A NAMEPLATE from a 1930s Great Western Railway steam locomotive is set to fetch up to £18,000 at auction.

Torquay Manor was built at the Swindon Works in about 1937 and started operating in January 1938.

It was the first of GWR’s 4-6-0 Manor Class and one of only 30 Manor Class locomotives, which were all built in Swindon.

The locomotive ended up in Shrewsbury, where it was withdrawn from service in August 1964 and then scrapped.

Fortunately, the right side green, red and black name plate was rescued before the engine was broken up and came into the family of the person who is now selling it.
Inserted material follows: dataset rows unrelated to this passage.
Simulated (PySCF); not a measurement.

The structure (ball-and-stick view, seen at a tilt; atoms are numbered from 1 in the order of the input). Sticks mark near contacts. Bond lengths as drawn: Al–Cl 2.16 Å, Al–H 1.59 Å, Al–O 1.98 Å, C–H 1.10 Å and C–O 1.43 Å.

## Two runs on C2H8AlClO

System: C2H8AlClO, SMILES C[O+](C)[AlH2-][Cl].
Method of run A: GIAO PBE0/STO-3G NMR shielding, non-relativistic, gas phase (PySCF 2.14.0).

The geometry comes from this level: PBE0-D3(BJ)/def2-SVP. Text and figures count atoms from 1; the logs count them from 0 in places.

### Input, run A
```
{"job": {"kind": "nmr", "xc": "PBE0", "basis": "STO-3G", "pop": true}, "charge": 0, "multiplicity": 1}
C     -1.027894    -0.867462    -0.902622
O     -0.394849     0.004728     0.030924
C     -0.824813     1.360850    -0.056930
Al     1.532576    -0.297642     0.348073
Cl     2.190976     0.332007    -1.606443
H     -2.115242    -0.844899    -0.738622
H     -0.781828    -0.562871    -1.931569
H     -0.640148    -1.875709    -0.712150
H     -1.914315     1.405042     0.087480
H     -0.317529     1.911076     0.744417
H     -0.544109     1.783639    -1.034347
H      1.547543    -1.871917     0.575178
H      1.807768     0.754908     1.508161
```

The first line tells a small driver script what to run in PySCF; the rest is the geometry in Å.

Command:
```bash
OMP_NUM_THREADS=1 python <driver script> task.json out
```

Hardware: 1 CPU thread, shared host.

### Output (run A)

It will be auctioned at Halls in Shrewsbury today.

A spokesman for the auctioneers said: “Torquay Manor was the first of the Manor Class 4-6-0 steam locomotives, No.7800 and first entered service in January 1938.

“By 1939 20 were in service. By 1959,21 Manors were in service in mid and south Wales. Their most prestigious working was the Cambrian Coast Express.”

The demise of Torquay Manor in 1964coincided with the infamous Beeching axe in 1963, when British Railways chief Dr Richard Beeching announced that 6,000 miles of track – a third of Britain’s 18,000 miles of railway – would be axed and these were mostly rural branch and cross country lines.